Battle For Leaf Peepers




Maine, Vermont Break Seasonal Campaigns
BOSTON–The states of Maine and Vermont are waging an advertising battle to attract tourists for the fall foliage season.
The Vermont Department of Tourism & Marketing recently launched its first fall campaign in a dozen years. Crafted by Paul Kaza Associates in South Burlington, Vt., the TV effort employs the tagline, “Fall. It’s our season,” and includes product placements from Green Mountain Coffee Roasters and Cabot Creamery. The two Vermont companies kicked in about $1 million to supplement the state’s annual $1 million media budget for tourism, said agency president Paul Kaza.

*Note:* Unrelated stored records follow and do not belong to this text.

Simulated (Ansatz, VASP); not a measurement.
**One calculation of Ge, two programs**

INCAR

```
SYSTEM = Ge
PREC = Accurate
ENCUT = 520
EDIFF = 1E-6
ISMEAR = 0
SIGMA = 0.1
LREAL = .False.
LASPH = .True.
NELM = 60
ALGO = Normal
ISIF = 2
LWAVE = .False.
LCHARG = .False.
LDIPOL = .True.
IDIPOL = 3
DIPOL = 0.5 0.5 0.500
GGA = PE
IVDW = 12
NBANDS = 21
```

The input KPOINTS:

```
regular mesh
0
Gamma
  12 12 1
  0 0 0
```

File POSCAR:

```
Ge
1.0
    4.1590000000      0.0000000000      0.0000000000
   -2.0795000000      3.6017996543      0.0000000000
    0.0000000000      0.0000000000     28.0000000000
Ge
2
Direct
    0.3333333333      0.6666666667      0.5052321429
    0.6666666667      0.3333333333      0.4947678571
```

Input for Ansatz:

A pair of 30-second spots showcase the state’s scenic beauty, including copious shots of fall foliage, in an effort to attract visitors from nearby markets such as Hartford, Conn.; Boston; Philadelphia; and Washington, D.C. The media budget for the three-week effort is $150,000, Kaza said.
Asked whether fall campaigns from Maine influenced Vermont’s decision to run seasonal ads, Kaza replied, “There’s no question” that competition was a motivating factor. Another driver was the fear that travelers would forgo a trip to Vermont under the misconception that severe winter ice storms had put a damper on fall foliage, said state tourism official Diane Konrady.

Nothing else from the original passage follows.